Barbaloot Sun 30-Jan-05 18:02:00

Probably not totally normal, in that most (ie more than 50%) kids are not quite as bad, but normal in that it still applies to a good few. My dd9 was, and largely still is, the same way, but ds wasn't and isn't. She is most reluctant to ever do anything she doesn't want to (tidying etc.) and has no thoughts to consequences of her actions. Sympathies to you because it is hard to deal with, normal strategies don't seem to work.

Might be worth looking carefully at her diet. DDs worst episodes did/do seem to correlate quite well with intakes of highly coloured/flavoured foods which we now try to avoid as far as possible without being obsessively paranoid. She is also mildly dyslexic, but not sure whether or not that has anything to do with these behaviours.

gothicmama Sun 30-Jan-05 18:05:57

thanks for this we are not the only family with dd4 who does teh same no helpful insights on ghow to handle it but relief we are not alone

SofiaAmes Sun 30-Jan-05 19:05:12

My dd is very similar....are you noticing a pattern here? Seems to be a quality more common in girls. It drives my dh crazy too and he too is convinced there is something wrong with our dd. He is absolutely convinced she is going to be the worst teenager ever and is already figuring out how he will deal with it. The funny thing is ...she is just like me. AND my mother describes me as a little child being very similar and particularly in contrast to my docile sweet obedient younger brother. She too was convinced there was something wrong with me and that I was going to be a problem child. The reality was that I was a remarkably obedient child in the end and ironically it was my brother that caused far more trouble. I think it is just a matter of growing into yourself and learning how to channel energy and achieve things in your own way.

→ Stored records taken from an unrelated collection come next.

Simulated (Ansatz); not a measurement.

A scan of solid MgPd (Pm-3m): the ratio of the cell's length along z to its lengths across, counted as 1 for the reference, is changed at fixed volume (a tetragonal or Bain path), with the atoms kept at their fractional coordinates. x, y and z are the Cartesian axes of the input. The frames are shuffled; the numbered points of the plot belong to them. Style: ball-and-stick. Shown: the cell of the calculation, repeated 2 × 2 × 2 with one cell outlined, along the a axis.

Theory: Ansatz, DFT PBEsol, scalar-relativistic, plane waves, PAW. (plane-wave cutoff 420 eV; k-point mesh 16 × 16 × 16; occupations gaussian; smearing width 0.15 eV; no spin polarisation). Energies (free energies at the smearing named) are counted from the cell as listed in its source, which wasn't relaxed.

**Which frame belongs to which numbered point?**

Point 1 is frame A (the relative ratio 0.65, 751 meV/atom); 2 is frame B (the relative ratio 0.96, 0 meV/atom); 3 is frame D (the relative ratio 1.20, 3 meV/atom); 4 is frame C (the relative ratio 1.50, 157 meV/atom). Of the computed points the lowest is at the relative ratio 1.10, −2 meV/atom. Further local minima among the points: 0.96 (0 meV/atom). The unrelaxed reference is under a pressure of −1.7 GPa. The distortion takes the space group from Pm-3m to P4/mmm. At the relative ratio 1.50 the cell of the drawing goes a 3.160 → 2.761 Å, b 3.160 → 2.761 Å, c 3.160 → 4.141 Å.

Don't worry jasper, I'm sure it will get better as she gets older.

paolosgirl Sun 30-Jan-05 19:11:46

I'm going to go against the girl thing here, with ds. He's 7 now, and he also is very challenging at times. His tempers are something to behold,a nd he would rather cut his arm off than do something he doesn't want to. The thing I find particularly hard to deal with is kind of hard to explain, but if he's got himself intent on something or focusing on something else, he will not look at me, and seems almost hyper.
He has been assessed by a psychologist - he's at the extreme end of normal apparently, but still hard work.
I would say from what you're saying that it is normal behaviour from a very single-minded child, but I'm no expert. If you are worried, could you mention it to your GP?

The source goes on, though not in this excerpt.